Bas de Wit
Breit für Leid

September 2 – October 21, 2006

A shipwrecked sailor who tore off one of his legs in order to create a signal; an elderly lady, caressing her cactus; a ghost who is darting out of a spraycan; dwarfs which push a wheelbarrow loaded with a monstrous erected penis; Donald Duck, whose beak is formed by intestines and a Minnie Mouse who is blind on one of her eyes – from these and other creatures the Dutch artist Bas de Wit (*1977) forms his visual repertoire of his paintings and sculptures.

At first sight, we believe to recognize personal from comic strips, fairy tales and narrations read by us in our youth. However, what irritates are the deformations, or better: the mean deconstructions of the associations we have when we see the figures. Because it is not Minnie Mouse with a friendly wink in her eye, but a Minnie Mouse monster, that is not really cute. And it is not Defoe’s hero Robinson Crusoe, who is – full of hope – looking forward to his future recovery. These figures subvert our expectations, nourished by clichés, as the exotic beauties of the South Pacific do who have been cloned by de Wit from Gauguin´s repertoire without getting too close to the original by, for instance, letting the nurturing mother smoke a cigarette; therefore, we do not see the longed-for “primitive”, beautiful and pure women. Our selective vision of the authenticity of the wild ones and its eurocentric background are, again, subverted by de Wit. These kinds of ironies are the potential of his works.
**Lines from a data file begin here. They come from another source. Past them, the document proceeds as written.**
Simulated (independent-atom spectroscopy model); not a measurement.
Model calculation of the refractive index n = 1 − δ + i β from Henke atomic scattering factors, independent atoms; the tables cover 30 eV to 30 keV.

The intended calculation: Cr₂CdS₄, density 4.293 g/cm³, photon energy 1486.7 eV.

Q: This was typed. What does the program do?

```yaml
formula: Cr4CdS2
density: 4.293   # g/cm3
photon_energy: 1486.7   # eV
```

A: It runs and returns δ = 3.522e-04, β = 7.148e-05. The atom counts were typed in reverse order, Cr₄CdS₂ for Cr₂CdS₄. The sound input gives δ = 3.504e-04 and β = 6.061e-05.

The artist is not aiming to represent with a more or less high degree of similarity figures or situations we know, but he tries to enlarge the spectrum of possible meanings. Bas de Wit does not pin down his works and us to only one meaning and he is thereby withdrawing the one valid meaning of a narration, the redeeming moral. Structural openness – contentwise as well as formal – can be said to be one characteristic feature of all his works. Thereby, de Wit is stimulating thinking processes, which, however, in the end he lets run dry. He frustrates us because our first associations are not true. By working like this, contents loose, on the one side, their significance and, on the other side, the possibilities of creating remain fascinating, as we can experience by following the processes of the artist’s creation:

Because Bas de Wit´s works gain their potential to worry their viewers also from the different ways of their production. Often, the traditional finito is confronted with the non-finito: While some areas of the paintings perfectly simulate reality – whatever that is in the world of fairy tale- and phantasy figures – and therefore seem to have clear meanings, others remain unfinished. And in particular the sculptures seem to be carelessly handcrafted, created in the chaos of the sloppy studio. While these parts of the works remain open as far as regards their content, on a formal level they let the viewer discover the processes of the production, which is another form of transparency: Bas de Wit is creating his sculptures with poisonous foams by taking masks from friends or himself. He lets shoot up, drip, and stick the polyurethanes.

In his paintings the acrylic paint runs over the canvas, seemingly without control, over preparatory drawings in charcoal, which often serve only as a kick- off point for surreal developments with their own logic and energy and thereby are neglected in the end. The first ideas about a work are only loosely connected to the final results. Finally, the openness of the works can be seen in the fact that often large parts of the paintings remain unpainted even though they remain important parts of the precisely controlled image and the picture plane.

The title of our exhibition, Breit für Leid, stands not only for the condition of being stoned which threatenes the artist when he does not use the necessary protective mask during the production of his sculptures, but – in German – it alludes also to the readiness to suffer, even though this happens rather in the image than anywhere else. Additional possible meanings of the title in German, which can barely be translated into other languages, do – again – rather dissolve any clarity then giving a clear meaning to the viewers. The only thing that becomes clear is that even the title chosen by Bas de Wit is a proof for his endeavor to structural openness in order to play a game of signs and meanings.